For a long time to come, the issue of the “Punctures” will be discussed in Pakistan’s chequered political history. Already, the party rank and file are reflected in contradictory statements of the party leadership. The synergy of the past one year breaking apart.

First, I was the one who considered it my responsibility to divulge this information at a party Core Committee meeting. The information was disclosed to me during a dinner in Agha Murtaza Poya’s house. As an ethical responsibility, I also accepted being the source on social media. I expected the party to conduct a discreet investigation into this information.

Secondly, despite a closed door meeting in which the media was informed of proceedings through a well drafted script, the information without deliberation was broken on the media by Mr. Naeem Ul Haq, the Chief of Staff to Imran Khan. A crucial element of collecting, collating and evaluating information into evidence was injudiciously thrown to the chatterbox. This prematurely let the cat out of the bag and deprived PTI of a coup de grace.

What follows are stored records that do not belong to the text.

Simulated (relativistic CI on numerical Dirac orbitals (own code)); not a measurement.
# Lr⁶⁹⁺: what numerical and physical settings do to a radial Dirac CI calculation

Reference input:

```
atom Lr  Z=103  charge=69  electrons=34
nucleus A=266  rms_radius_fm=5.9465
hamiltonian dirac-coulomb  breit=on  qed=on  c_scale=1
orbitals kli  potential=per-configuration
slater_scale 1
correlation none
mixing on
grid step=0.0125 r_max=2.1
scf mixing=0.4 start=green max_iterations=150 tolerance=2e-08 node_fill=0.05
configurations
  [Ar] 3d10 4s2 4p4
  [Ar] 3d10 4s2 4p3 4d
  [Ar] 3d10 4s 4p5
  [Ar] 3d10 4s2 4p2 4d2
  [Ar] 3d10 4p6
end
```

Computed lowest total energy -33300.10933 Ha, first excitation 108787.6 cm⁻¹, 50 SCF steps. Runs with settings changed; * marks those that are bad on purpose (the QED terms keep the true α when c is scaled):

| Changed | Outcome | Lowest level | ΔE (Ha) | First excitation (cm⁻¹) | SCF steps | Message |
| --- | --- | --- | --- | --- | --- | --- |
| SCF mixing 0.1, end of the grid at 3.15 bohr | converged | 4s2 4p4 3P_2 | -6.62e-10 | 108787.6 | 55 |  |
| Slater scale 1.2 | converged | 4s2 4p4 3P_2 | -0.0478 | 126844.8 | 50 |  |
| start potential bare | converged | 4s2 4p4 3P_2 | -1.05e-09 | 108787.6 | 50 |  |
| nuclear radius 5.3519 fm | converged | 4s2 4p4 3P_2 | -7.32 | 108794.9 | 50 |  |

Thirdly, despite the fact that the entire movement was built on this slogan, no party leader deliberated on it for fifteen months. This irked me and I continued to work through my analysis in the newspaper. With hindsight, I wonder if any party leader ever read my analysis spread over six opinions in The Nation. Had they, the entire approach of handling the rigging allegations before the Judicial Inquiry Commission would have been different. Belatedly, I did submit a statistical academic analysis supported by empirical evidence on 110 National Assembly constituencies with skewed and irregular patterns.  I always felt that this should have formed the punchline arguments. Whether Abdul Hafeez Peerzada and party hierarchy considered the study credible remains to be seen? I still feel this is the only way to beat the highly corrupt election mechanism of Pakistan.

In the meanwhile, Dr Ejaz after having met the top party leadership through his sources became hostile. Despite his initial zeal, he refused to cooperate for reasons best known to him. I do not agree with him that it was an academic exercise. In a talk show with Mubasshir Luqman in 2014, he had appeared far more committed than he is now.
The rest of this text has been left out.